In “The Transcendentalist,” a lecture read at the Masonic Temple in Boston, in January 1842, Emerson declared:
“What is popularly called Transcendentalism among us, is Idealism; Idealism as it appears in 1842….As thinkers, mankind have ever divided into two sects, Materialists and Idealist; the first class founding on experience, the second on consciousness; the first class beginning to think from the data of the senses, the second class perceive that the senses are not final, and say The senses give us representations of things, but what are things themselves, they cannot tell. The materialist insist on facts, on history, on the force of circumstances and the animal wants of man; the idealist on the power of Thought and Will, on inspiration, on miracle, on individual culture. These two modes of thinking are both natural, but the idealist contends that his way of thinking is in higher nature. He concedes all that the other affirms, admits the impressions of sense, admits the impression of sense, admits their coherency, their use and beauty, and then asks the materialist for his grounds of assurance that things are as senses represent them….Every materialist will be an idealist; but an idealist can never go backward to be a materialist.”(Emerson, Selected Essays, 239-240).

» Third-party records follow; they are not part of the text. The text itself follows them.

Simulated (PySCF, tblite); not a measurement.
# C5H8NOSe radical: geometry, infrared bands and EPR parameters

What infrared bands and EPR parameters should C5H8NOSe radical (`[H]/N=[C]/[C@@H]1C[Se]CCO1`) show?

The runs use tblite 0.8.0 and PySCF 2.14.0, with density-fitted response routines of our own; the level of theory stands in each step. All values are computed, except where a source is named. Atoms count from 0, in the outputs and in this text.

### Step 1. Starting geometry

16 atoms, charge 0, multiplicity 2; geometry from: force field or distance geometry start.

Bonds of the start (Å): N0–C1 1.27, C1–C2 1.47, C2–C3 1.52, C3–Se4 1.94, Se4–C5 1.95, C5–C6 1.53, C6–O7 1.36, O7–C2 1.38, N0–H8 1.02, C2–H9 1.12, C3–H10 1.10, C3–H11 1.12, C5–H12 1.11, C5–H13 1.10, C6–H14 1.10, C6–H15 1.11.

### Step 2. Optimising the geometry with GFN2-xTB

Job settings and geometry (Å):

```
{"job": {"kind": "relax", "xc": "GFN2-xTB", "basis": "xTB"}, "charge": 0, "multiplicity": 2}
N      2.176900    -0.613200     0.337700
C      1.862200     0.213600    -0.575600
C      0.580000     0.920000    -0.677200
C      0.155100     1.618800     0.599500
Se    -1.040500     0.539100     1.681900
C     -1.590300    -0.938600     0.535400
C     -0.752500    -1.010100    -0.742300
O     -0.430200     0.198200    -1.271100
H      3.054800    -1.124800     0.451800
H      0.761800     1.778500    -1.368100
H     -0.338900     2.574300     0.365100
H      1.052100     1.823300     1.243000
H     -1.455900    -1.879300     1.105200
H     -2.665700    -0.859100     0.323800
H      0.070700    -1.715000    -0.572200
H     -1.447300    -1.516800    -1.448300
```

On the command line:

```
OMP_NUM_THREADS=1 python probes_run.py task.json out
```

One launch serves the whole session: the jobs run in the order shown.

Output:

Independent from organized religion, Emerson and the Transcendentalists conveyed nonetheless an optimistic message on mankind and human destiny. “Transcendentalism declared meaning in everything, and in all meanings was good, part and connected by divine plan. Emerson refuted evil, insisting it was not an entity in itself, but simply the absence of good. If good introduces, evil dissipates.” (Brulatour).

This message of optimism was an echo of the 18th century Enlightenment as adapted to the novelty of America which, as a blank national slate, was seen by Emerson as a territory of hope, where all the ancient utopias of freedom could revive and prosper. Emerson found adherents and followers, sometimes people who couldn’t understand or explain Emerson’s deep thought but who felt an automatic empathy with his optimism, for it was also theirs. However, this thrust toward future had also its enemies. “Anti-transcendentalists rejected such an outlook on humanity. They declared such optimism naïve and unrealistic. The anti-transcendentalist reflected a more pessimistic attitude, focusing on man’s uncertainty and limited potential in the universe: Nature is vast and incomprehensible, a reflection of the struggle between good and evil.” (Brulatour). Incredibly, Poe, the only other equivalent writer of his time, the only one who had Emerson’s height and gave his measure, opposed him. He was fought back. As the writer John Updike pointed out:

“To someone of Emerson’s generation, European thought and writing was almost all there was; Puritan sermons, Benjamin Franklin’s blithe compositions, the Founding Fathers’ chiseled eloquence, Washington Irving’s sketches, and James Fennimore Cooper’s Leatherstocking Tales—all were easily overlookable by a serious American aspirant to high thought and poetry in the early nineteenth century. To Emerson, Poe, his only peer as a homegrown critical and creative mind, was ‘the jingle man.’” (Updike).

If Emerson belittled Poe because of his predictable rhymes in his poem “The Bells,” Poe –who was the first to pick a quarrel with Emerson- laughed at the Transcendentalist for something that went beyond the literary style : “Poe attacked stylistic excesses, but his irreverence extended to the social philosophy of the Transcendentalists. Fashioning himself a member of the Virginia gentry, a social class to which he could only aspire, he objected to Transcendentalist views on abolition and reform. Adopting a hostile stance once again because of regional bias, he hardly discriminated among individual literary figures and social thinkers. He referred to Boston as Frogpond or as headquarters of ‘the humanity clique,’ and lumped together writers from this city with Transcendentalists and Socialists.” (Hayes, 15) Posing as the aristocrat he wanted to be and was not, Poe couldn’t but reject the democratic philosophy of Emerson, which went even beyond the Constitution to enhance the Supreme Freedom of man. Poe’s idea of the world had still some nostalgia of Europe, as he showed in his gothic stories set in Great Britain or in a Virginia still modeled after the British culture – something still perceptible in Richmond, for instance. Poe certainly couldn’t perceive the New World as a promise and less, enjoy in it. Poe’s own character signed by the death of his mother and other closer relatives would align him rather on the side of melancholy and, by his own nature, he would become a pessimist, skeptic on man’s power to overcome his destiny and succeed.

“During his lifetime, he [Poe] achieved only a modicum of the literary fame he so resented in writers such as Longfellow and the Concord transcendentalist whom Poe derisively referred to as “Frogpondians.” Writing in an age where America’s literary and national voices were shaped by Emersonian transcendentalism and its faith in nature, self-reliance and an expansionist philosophy, Poe offered a constant rebuttal by asserting that we inhabit a universe unfavorably disposed toward humankind, that human nature itself was simply untrustworthy. As the America of the 1840 looked brightly into a future of limitless possibilities, Poe’s work counterpointed the general spirit of American optimism by revealing the human propensity to seek pain rather than tranquility.” (Magistrale).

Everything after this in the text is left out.